The soldiers of Rome's fabled Ninth Legion may have disappeared nearly two millennia ago, but Hollywood's fascination with them remains. The Eagle, directed by Kevin Macdonald (The Last King of Scotland), is the second mid-budget action flick to involve the Ninth in as many years, the first being Centurion, a hack-and-slash B-movie from genre director Neil Marshall.
In comparison to Marshall's film, The Eagle is a bit classier in tone and considerably milder in content, perhaps out of deference to its source material, Rosemary Sutcliff's The Eagle of the Ninth, a children's novel regarded by many as a classic. That little demographic detail might help explain Macdonald's someone odd decision to cast Channing Tatum, star of Step Up and G.I. Joe: The Rise of Cobra, in the lead role of a second-century Roman Centurion. Tatum has played soldiers of various stripes before, but never a commander, and never in an earnest period piece like The Eagle; he fits the suit nicely, but I fear he might be in over his head otherwise.

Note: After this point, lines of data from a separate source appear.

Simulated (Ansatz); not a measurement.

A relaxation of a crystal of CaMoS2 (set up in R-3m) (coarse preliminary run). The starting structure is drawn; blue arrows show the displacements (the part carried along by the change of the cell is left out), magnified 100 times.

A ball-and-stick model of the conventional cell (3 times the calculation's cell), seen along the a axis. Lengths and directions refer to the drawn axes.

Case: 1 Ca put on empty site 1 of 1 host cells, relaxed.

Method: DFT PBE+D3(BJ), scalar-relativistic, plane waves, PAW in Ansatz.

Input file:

As the film is set in the year AD 140. 20 years prior, the 5,000-strong Ninth Legion marched into Northern Britain under the leadership of a general named Flavius Aquila, and never returned. Flavius's son, Marcus Aquila (Tatum), arrives at a remote outpost on the island, determined to restore his family's good name via feats of gallantry on the battlefield. He seems well on his way toward doing so, too, until an ill-fated encounter with an enemy chariot leaves him nearly crippled, and he is declared unfit for further service.
While recuperating from his wounds, Marcus receives word that the golden Eagle of the Ninth, the lost legion's official emblem, has been seen in the hands of the Seal People, one of several savage native tribes that roam the wilderness beyond Hadrian's Wall. Attempting to recover this potent symbol of Rome's glory might be a virtual suicide mission, Marcus reasons, but it might also be his only chance to remove the taint that his father's ignominious defeat left upon his family's reputation.
And so he endeavors to find it, bringing along his British slave, Esca (Jamie Bell), a former prisoner of war whose well-groomed mane suggests that his Roman captors were not so cruel as to deny him access to conditioner and a blow-dryer. He seethes with resentment toward Marcus, whose Centurion predecessors pillaged his tribe just a few years prior, but he is nonetheless bound by honor to serve him after being spared from the gladiator's blade through Marcus's intervention.
The thrust of the film is Marcus's relationship with Esca, which begins as a prickly culture-clash but gradually evolves into a sincere brotherly bond, forged by various skirmishes with local warriors amidst the cold and forbidding landscape of Caledonia (now Scotland). You'll find very little indication of this in The Eagle's opening act, however. Macdonald devotes the first 25 minutes or so to setting up an entirely different film - a more conventional sword-and-sandals tale of an undermanned garrison fending off barbarian sieges -- before resetting the narrative and fixing on the bromantic angle that carries it through to the closing credits.
The prolonged dual set-ups disrupt the natural action-movie rhythm, and The Eagle enters a somnolent phase at a point when it feels as if it should be building momentum. The lull gives us far too much time to contemplate Tatum's shifting accent, which sometimes resembles an Irish brogue, other times a more contemporary Southern-American-Meathead intonation. For whatever reason, Macdonald either didn't notice the inconsistency or didn't consider it germane to the film's proceedings. It's a shame, because it pierces the layer of authenticity that the director so carefully - and convincingly - labors to create. If this is second-century Britain, what's that kid from Alabama doing here?
Hollywood.com rated this film 2 1/2 stars.